A majority of states deserve a failing grade for how they handle the teaching of civil rights history in their standards, while just three—Alabama, Florida, and New York—merit an A, concludes a new report by the Southern Poverty Law Center.

The analysis is being billed as a first-of-its-kind look at how states approach the teaching of civil rights history.

"In most states, the requirements for teaching about the civil rights movement are grossly inadequate to nonexistent," says the report, issued today by the Montgomery, Ala.-based civil rights organization. "Generally speaking, the farther away from the South—and the smaller the African-American population—the less attention paid to the civil rights movement."

The report comes as a ceremony is slated for Oct. 16 to dedicate a new monument on the National Mall in Washington to the Rev. Martin Luther King Jr. It also comes just three months after a new round of national testing data suggested most American students are not "proficient" in their understanding of U.S. history.

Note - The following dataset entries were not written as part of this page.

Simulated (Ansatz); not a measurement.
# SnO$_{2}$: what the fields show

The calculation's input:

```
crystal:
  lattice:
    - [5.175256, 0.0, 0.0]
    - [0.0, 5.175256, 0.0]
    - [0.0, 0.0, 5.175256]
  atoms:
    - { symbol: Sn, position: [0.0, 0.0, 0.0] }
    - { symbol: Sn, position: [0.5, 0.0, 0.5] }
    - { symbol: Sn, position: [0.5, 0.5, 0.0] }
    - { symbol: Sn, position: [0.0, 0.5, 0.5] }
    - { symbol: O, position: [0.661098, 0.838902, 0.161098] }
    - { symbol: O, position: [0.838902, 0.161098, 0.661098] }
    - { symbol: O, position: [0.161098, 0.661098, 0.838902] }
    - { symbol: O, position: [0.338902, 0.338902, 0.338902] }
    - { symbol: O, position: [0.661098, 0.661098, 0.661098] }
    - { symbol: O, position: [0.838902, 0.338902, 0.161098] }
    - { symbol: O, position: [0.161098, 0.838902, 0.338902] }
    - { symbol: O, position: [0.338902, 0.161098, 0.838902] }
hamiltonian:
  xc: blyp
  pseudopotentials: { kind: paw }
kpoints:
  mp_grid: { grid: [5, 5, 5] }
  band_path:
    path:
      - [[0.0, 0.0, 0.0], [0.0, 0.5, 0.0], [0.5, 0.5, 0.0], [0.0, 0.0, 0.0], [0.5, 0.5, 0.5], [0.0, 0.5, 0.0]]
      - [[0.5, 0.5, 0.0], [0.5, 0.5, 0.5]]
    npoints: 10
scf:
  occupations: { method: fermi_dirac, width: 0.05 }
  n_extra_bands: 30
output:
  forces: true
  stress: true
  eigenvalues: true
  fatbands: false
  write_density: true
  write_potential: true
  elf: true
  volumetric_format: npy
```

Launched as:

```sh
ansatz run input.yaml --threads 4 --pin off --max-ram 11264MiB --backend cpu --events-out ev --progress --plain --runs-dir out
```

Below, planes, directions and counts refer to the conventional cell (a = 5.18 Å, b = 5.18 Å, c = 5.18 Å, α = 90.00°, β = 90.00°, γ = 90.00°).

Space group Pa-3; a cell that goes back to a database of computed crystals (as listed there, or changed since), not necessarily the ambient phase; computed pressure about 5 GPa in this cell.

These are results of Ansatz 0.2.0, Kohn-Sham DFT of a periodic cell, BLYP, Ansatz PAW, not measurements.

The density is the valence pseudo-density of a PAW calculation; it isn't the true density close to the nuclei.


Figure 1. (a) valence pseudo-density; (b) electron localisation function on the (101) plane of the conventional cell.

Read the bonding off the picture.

The Southern Poverty Law Center study notes that on the National Assessment of Educational Progress in U.S. history, only 2 percent of high school seniors could correctly answer a simple question about the U.S. Supreme Court's landmark Brown v. Board of Education decision.

In a foreword to the report, Julian Bond, the chairman emeritus of the NAACP, laments how little many students know about the history of civil rights.

"An educated populace must be taught basics about American history," he writes. "One of these basics is the civil rights movement, a nonviolent revolution as important as the first American Revolution. It is a history that continues to shape the America we all live in today."

The grades for states were based on a rubric that placed the most emphasis on the content students should know about civil rights history, divided into six categories: events, leaders, groups, causes, obstacles, and tactics. Beyond that, 15 percent was based on how each state's standards contextualized the movement.

The 35 states receiving an F spanned the country, from California and New Mexico to Ohio, New Jersey, North Carolina, and Maine. Another three states, Arizona, Arkansas, and Massachusetts, plus the District of Columbia got a D. (I should caution that some states generally keep their social studies standards pretty broad, which could help explain some of the low grades. This issue came up in a recent analysis of how state standards handle terrorism and the teaching of the 9/11 attacks.)

The new analysis provides considerable detail about how exactly states approach civil rights in their standards.

"Some states went into a surprising amount of detail in their civil rights-related requirements," the report says. "Sometimes these details were specific to events in a state (e.g., the Tallahassee bus boycott in Florida); at other times, they did not seem to have a particular relationship to a state's particular history (e.g. Massachusetts' requirement that students learn about the Nation of Islam)."

Only 19 states require students to learn about the Brown decision, while 18 include Dr. King. Less than one-quarter call on students to learn about key legislation, like the 1964 Civil Rights Act or the 1965 Voting Rights Act.

"In general, state requirements are few and scattered," the report finds. "Even when states agree about the need to teach the civil rights movement, they do not agree about the essential knowledge needed to understand the movement."